Bai-YT / ConsistencyTTA

ConsistencyTTA: Accelerating Diffusion-Based Text-to-Audio Generation with Consistency Distillation
MIT License
26 stars 0 forks source link

Question from Consistency Model Beginner #1

Closed Lxr199 closed 1 month ago

Lxr199 commented 2 months ago

Thank you very much for your excellent work!

I am a beginner currently learning about diffusion models, and I would like to ask whether the teacher model used to finally train the consistency model has been distilled from TANGO, which was trained with DDPM schedule, using the DDIM method? If I want to perform a similar consistency distillation, does my teacher need to be one that was trained using the DDIM schedule, or can it be one trained with the DDPM schedule instead?

Bai-YT commented 2 months ago

Hi! Teacher can be trained with DDPM (we used DDPM as in TANGO paper). During distillation, we recommend using the Heun solver to query the teacher. It works better than DDIM in our experiments.

Lxr199 commented 2 months ago

Thank you so much for your kind reply! I have a further question related to the concept and theory:

I am a bit confused about the Heun solver, particularly the Karras part. I am exploring how to customize a model structure to follow the general logic of your code and apply consistency distillation to my task (which is not related to image/audio with UNet, so I must modify the code). In my previous work to generate a pre-trained model, the model was trained and sampled according to Karras, which seems to set "sigma_min" and "sigma_max" instead of using betas as in the default Heun solver. How should I understand this difference? Can I directly switch my previous Karras schedule to the official Heun solver in Hugging Face for training and sampling, by slightly altering some logic related to noise addition and timestep embedding?

And just one last quick question: Is it doable to distill the consistency model by directly predicting the denoised sample instead of predicting the added noise? (My pretrained model performs well by directly predicting denoised samples).

I apologize for the lengthy questions. Thank you again for your wonderful work! It really inspires me a lot!

Bai-YT commented 1 month ago

Yes the Heun solver is fully compatible with the Karras schedule. We used Huggingface’s diffuser package for the schedulers. Their API allows for selecting uniform or Karras schedule. The API also allows for switching between $\epsilon$ or $x_0$ prediction. Their documentations should have a detailed discussion on this.

Lxr199 commented 1 month ago

Thank you so much! I have successfully integrated my pretrained model into your code thanks to your work.

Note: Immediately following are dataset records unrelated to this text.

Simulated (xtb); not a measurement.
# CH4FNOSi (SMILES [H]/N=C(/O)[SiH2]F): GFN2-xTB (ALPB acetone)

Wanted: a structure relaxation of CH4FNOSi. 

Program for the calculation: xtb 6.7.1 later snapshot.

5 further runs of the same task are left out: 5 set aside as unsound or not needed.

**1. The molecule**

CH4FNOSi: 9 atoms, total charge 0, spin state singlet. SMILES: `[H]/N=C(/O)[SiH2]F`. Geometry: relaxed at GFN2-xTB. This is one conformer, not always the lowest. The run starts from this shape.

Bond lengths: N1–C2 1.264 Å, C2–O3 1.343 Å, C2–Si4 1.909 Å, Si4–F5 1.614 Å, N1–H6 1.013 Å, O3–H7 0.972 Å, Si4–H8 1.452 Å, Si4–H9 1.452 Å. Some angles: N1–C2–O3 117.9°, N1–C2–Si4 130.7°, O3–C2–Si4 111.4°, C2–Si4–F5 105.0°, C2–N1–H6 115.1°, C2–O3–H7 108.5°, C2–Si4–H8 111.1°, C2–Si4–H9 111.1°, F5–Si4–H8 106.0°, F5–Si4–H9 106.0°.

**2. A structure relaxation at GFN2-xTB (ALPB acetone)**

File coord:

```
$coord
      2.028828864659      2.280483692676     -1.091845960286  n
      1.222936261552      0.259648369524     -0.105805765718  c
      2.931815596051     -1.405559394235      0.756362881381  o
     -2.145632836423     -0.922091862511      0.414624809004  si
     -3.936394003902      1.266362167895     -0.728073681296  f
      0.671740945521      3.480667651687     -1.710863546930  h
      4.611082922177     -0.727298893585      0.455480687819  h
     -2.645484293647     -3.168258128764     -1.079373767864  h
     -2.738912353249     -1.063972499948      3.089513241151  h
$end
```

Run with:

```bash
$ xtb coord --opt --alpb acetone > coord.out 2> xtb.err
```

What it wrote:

However, when I proceed to the training process, I notice that the loss does not decrease at all. I have been trying to identify the issue for several days but have made no progress. My pretrained model strictly follows the Karras EDM schedule and achieves very good generation results with 20+ steps sampling process using the Karras schedule. I understand that this issue could arise from many different factors, but I would like to ask if you could share some of your experiences during the training process? Lastly, thank you again for the very clear code structure and your previous patience. Excellent work!

Bai-YT commented 1 month ago

My observation has been that the consistency loss decreases during the first epoch of AudioCaps. After that, the loss becomes relatively stagnant and does not go to zero. Despite this, the generation quality of the consistency student model continues to improve.

Lxr199 commented 1 month ago

Good news to tell my model also works pretty good. Thank you so much for your exceptional support!

Bai-YT commented 1 month ago

No problem. Glad to hear that!